The fine print of Decree Law 302 doesn't stop there. The restrictions on leaving are even more severe for other professionals such as teachers and professors. Frightened by the growing loss of personnel in the field of education, Cuban leaders are trying to put a brake on escapes from the classroom. And they are doing it in the way it has always been done, not by paying better salaries or improving working conditions, but by force.
One of the perverse incentives unleashed by this strategy is expected to be enrollment declines for professional, legal, and engineering studies. If students know ahead of time that once they graduate in certain specialties it will be very difficult for them to travel, they will avoid getting degrees in them. A measure intended to fight "brain drain" could generate a decrease in the numbers who aspire to higher education.

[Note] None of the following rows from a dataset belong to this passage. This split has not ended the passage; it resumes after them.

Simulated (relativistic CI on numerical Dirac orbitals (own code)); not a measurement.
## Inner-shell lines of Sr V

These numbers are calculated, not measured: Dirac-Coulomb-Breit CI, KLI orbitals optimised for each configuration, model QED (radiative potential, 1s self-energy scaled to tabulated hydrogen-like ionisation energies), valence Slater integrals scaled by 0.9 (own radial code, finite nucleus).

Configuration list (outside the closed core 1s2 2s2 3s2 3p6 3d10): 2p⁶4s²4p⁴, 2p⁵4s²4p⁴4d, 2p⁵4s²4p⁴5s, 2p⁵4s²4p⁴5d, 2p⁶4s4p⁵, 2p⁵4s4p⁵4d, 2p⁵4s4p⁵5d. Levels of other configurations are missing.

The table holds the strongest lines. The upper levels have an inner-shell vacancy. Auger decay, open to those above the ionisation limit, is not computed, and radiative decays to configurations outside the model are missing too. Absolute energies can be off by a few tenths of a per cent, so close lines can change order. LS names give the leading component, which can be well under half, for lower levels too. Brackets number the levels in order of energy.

Notably absent from the new relaxations are Cuban emigrants. The time allowed for their visits home was increased -- from 60 to 90 days, but the right to reside permanently in the country of their birth has not been returned to them. Repatriation for these people will have to be processed in the Cuban consulate of their country of residence, and will only be authorized in very specific cases, such as terminal illness or others.
Nor will these immigrants who return home be permitted to own property on the island, to buy houses or cars, or to inherit any of these possessions. Under the new law, Cubans around the world will continue to be third-class citizens, who support the economy -- with their remittances -- of a country that doesn't not want them back.